The old man succeeds in finding a spot in the pond deep enough to drown the cats, but then he loses a crutch in the deeper part of the water and falls in. Then he is immediately, totally swarmed by rats who start eating him. “Help me!” he starts crying out, “I’m being eaten by rats!”
The hot dog vendor hears his distress and comes running—only to jam a butcher knife into him and then kick his corpse closer to the drainage pipe where the rats are coming from. For context, it is important to note that this faceless hot dog man’s motivations are never elucidated, that he shows up in neither prior nor subsequent scenes, and that the drowned cats mauled a woman half to death in an earlier scene.

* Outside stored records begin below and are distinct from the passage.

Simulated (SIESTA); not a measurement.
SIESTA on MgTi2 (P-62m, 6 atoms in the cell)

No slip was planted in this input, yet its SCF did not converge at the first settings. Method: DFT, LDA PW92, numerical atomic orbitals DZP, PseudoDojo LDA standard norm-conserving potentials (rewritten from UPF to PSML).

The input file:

“Everything in Argento’s movies is trying to kill you,” says Guillermo del Toro partway through Dario Argento Panico, a documentary on the Italian director’s career. He’s absolutely right about that. It’s so pervasive and unexplained that you often have no idea what might happen in a given scene: Any character might die; any other character, even a perspective character, might turn out to be a psychotic killer.
It’s appropriate, then, that a look into Argento’s career is titled “Panic.” That’s the overarching feeling his movies evoke. From early on, you are taught that something might come bursting from out of frame at any moment, splattering blood all over the place.
Simone Scafidi’s documentary follows Argento, still active in his fifth decade as a director, as he isolates in a cushy Italian hotel to finish a script. Coming in at under 100 minutes, though, Dario Argento Panico feels frustratingly light when you consider the length of Argento’s career and the long shadow of his influence on horror, both in the giallo subgenre and well beyond it. It’s gratifying that Scafidi pulled in big names like Gaspar Noé, del Toro and Nicolas Winding Refn, whose works all recall Argento’s in one way or another, it’s just that they’re not nearly as interesting as the material we get from Argento himself, or his sister, or especially from his daughter and actor in many of his films, Asia Argento. What does baring it all in movies directed by one’s own father do to a familial relationship? We get what feels like just a suggestion of that here.
You get the unmistakable impression, though, that the reason is because Argento himself isn’t willing to go much deeper. This may be all we’re able to glean from him, in light of that. It seems like the documentary crew were only able to get a precious few candid scenes with him approved, and so it’s telling what touches of personality do make it in: Argento at one point asks a server for something in a way that feels terse, but then calls a “Grazie!” over his shoulder, as if belatedly realizing that he was short with someone.